Large hole reappears on lands near mining network in Co Monaghan

Mining company said it is the same crown hole that appeared in August

An aerial view of the latest sinkhole on Gyproc property in Co Monaghan. Photograph: Pat Byrne.

A large hole has re-emerged on lands attached to an old mining company in Co Monaghan.

The latest subsidence is understood to be the same crown hole that occurred on the field in August 2019.

Sinkholes occur naturally in limestone areas while crown holes, which look the same, are the result of subterranean human activity, including mining.

Gyproc mining company, which operates in the area, said the hole is the same crown hole that appeared previously and it has occurred because the material that was used to backfill the original hole has now settled and subsided.


The subsidence, which is approximately 350 metres from the nearest building, was noticed during a routine inspection of the site on Saturday evening.

The company said the hole is located within Gyproc-owned lands, adding that it is not close to any private homes, public infrastructure or bordering roads.

“Gyproc is confident it poses no risk to the public. In keeping with best practice, we have notified all relevant governmental and county council authorities,” a statement said.

“ We will continue to monitor and survey the area and provide updated information from surveys in the coming days to the relevant authorities and to keep people informed.”

The new hole is said to be cone-shaped, but slightly smaller in size than the one that appeared during the summer. An official survey of the hole is due to take place on Tuesday.

This hole is one of three separate holes that have appeared on land in the area over the past year-and-a-half.

The location of the subsidence is two to three fields away from where a sinkhole appeared at Magheracloone Mitchells GAA club in September, 2018.

In January last year, politicians, local authority officials and residents in the south Co Monaghan area agreed to hold regular meetings on the problem of recurring subsidence.

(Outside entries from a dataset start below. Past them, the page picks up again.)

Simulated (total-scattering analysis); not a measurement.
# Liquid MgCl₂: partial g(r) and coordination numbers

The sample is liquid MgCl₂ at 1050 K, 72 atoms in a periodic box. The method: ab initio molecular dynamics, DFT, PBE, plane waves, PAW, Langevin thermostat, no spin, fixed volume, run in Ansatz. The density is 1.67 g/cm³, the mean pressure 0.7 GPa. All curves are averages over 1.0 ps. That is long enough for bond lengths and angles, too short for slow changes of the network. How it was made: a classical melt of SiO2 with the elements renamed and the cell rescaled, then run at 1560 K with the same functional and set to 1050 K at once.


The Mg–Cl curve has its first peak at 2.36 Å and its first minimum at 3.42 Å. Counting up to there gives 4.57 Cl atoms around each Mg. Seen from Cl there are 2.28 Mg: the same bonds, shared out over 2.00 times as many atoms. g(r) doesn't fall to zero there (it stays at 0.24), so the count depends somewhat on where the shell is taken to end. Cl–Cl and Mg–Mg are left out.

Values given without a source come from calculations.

It is a continued source of concern for locals, some of whom were required to leave their homes following the incident in September 2018.

An area between Carrickmacross in Co Monaghan and Kingscourt in Co Cavan has been mined for gypsum since the early 20th century.

Gyproc has repeatedly apologised for the disruption caused by the land collapse at the local community centre and GAA pitch, and the closure of the L4900 linking the village to the main R179 Carrickmacross-Kingscourt road.